Security Experts:

Organizations Warned: STUN Servers Increasingly Abused for DDoS Attacks

Application and network performance management company NETSCOUT warned organizations this week that STUN servers have been increasingly abused for distributed denial-of-service (DDoS) attacks, and there are tens of thousands of servers that could be abused for such attacks by malicious actors.

The Session Traversal Utilities for NAT (STUN) protocol serves as a tool for other protocols in dealing with Network Address Translator (NAT) traversal, helping applications discover the NATs and firewalls that are between them and the Internet. It also enables applications to determine the public IP allocated to them by the NAT.

According to NETSCOUT, threat actors have been adding STUN reflection/amplification to DDoS-for-hire services.

While the amplification rate is only 2.32 to 1, UDP reflection/amplification attacks abusing STUN services can be more difficult to mitigate without overblocking legitimate traffic. NETSCOUT discovered more than 75,000 STUN servers that could be abused for DDoS attacks and the company has seen significant multi-vector attacks that include STUN as a component.

“Observed attack bandwidth (bps) sizes range from ~15 Gbps to ~60 Gbps for single-vector STUN reflection/amplification attacks and up to an aggregate 2 Tbps for multivector attacks that include STUN as a component,” NETSCOUT said.

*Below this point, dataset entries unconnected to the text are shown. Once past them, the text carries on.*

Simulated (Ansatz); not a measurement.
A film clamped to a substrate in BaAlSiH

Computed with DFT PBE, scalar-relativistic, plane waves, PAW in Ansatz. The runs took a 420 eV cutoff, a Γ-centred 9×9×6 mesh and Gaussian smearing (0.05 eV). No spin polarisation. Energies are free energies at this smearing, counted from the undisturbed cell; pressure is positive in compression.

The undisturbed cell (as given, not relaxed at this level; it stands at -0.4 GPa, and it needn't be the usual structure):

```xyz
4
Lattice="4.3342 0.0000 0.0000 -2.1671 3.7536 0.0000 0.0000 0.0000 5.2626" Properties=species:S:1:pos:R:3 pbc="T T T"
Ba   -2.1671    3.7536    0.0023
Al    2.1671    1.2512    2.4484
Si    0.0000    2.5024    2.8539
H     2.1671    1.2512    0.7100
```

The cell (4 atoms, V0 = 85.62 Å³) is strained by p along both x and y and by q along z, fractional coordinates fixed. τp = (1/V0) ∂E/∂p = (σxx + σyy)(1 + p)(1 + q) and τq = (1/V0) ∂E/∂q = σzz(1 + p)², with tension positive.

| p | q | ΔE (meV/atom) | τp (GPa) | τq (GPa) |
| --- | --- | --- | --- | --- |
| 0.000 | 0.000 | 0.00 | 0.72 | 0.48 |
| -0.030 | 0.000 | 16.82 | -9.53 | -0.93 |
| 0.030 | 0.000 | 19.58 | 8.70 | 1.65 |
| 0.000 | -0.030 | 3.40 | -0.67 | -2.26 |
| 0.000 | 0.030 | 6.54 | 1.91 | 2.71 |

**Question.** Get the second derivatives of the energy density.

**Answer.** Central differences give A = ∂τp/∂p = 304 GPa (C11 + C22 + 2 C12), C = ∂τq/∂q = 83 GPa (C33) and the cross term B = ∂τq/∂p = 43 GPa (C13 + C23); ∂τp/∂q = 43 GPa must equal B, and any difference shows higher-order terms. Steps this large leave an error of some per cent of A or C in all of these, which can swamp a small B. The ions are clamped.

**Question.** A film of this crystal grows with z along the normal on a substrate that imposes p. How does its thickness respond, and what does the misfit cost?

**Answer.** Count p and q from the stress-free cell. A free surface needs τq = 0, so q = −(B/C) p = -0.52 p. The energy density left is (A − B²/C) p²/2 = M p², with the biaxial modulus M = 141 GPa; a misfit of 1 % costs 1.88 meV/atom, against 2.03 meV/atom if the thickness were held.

“The highest observed throughput (pps) for a single-vector STUN reflection/amplification attack is ~6 Mpps and up to an aggregate ~836.3 Mpps for multivector attacks that include STUN as a component,” it added.

The company pointed out that the organizations whose STUN servers are abused in these DDoS attacks can also experience disruptions.

NETSCOUT has provided a series of recommendations for network operators and other organizations on preventing and mitigating DDoS attacks that leverage STUN.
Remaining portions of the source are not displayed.